Does that seem ludicrous? On the one hand, certainly. On the other hand, it seems that the tenor is a presumption that a marriage may ONLY incorporate one 46,XX and one 46,XY and everyone else is denied access to the legal privilege of marriage. Of course the moment that the Legislature tries to do that, then you get into the Constitutional ramifications that lead to statutory fail.
At the moment, the Family Code does NOT define a man nor define a woman. It simply says that marriage is between one man and one woman. There is a provision that precludes recognition of 'same sex' marriages or civil unions, but again, no provision for the determination of sex by statute.
QuoteBut this ruling will be used by many anti-trans cases from now on.

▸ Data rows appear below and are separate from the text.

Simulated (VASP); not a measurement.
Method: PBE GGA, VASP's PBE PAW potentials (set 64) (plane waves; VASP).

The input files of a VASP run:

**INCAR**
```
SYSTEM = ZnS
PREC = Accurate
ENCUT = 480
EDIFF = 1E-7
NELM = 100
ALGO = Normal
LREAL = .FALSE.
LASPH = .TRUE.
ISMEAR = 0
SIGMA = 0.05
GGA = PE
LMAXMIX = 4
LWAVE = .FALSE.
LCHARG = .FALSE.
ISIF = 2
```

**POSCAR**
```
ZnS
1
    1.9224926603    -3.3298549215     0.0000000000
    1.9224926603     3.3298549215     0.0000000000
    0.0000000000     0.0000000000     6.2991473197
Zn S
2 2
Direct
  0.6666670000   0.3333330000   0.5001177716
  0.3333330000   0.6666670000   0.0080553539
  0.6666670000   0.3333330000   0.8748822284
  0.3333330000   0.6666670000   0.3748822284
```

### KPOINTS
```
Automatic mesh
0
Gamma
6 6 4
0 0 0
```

Not necessarily. As horribly wrong as I feel Judge Clapp's ruling is (and all I have seen discussed is the draft), the reality is that, at this very moment, the only people truly screwed by THIS particular ruling are those subject to the jurisdiction of the 329th Judicial District Court in Wharton County (which obviously includes Nikki). It is NOT binding upon the balance of the State just as
Littleton is not controlling beyond the jurisdictional limits of the 4th Court of Appeals at San Antonio (an area covering 32 counties in South Texas, many of which are not heavily populated outside of perhaps Bexar County and Guadalupe County). Can it be considered by other Courts as a persuasive holding? Sure. But they are not bound by it any more than, as an example, the 14th Court of Appeals at Houston is bound by a holding in the 12th Court of Appeals at Texarkana except and unless the 12th's holding was later affirmed by the CCA in Austin.
There is a lot of bad case dicta out there in ALL areas of practice. Competent counsel will ALWAYS be aware of what is out there and will expect the crap to be pulled out of the books. In our recent win at the CCA, the State sought to cling to dicta from a case decided just months earlier that produces a completely bass-ackwards result and the CCA called them out on the fact that it was disingenous to interpret the 5th Circuit's holding in that particular manner (we knew what the State would do with that case because we had also been involved with the case from the 5th). But each of those two cases also involved appellants who had less than stellar factual histories.
Pretty client histories rarely tend to be the ones you draw when getting useful caselaw. In order to make the law work, one tends to have to be able to demonstrate that it applies equally, no matter how many warts the factual background might contain. And that holds true no matter whether one is working within the civil realm or the criminal realm.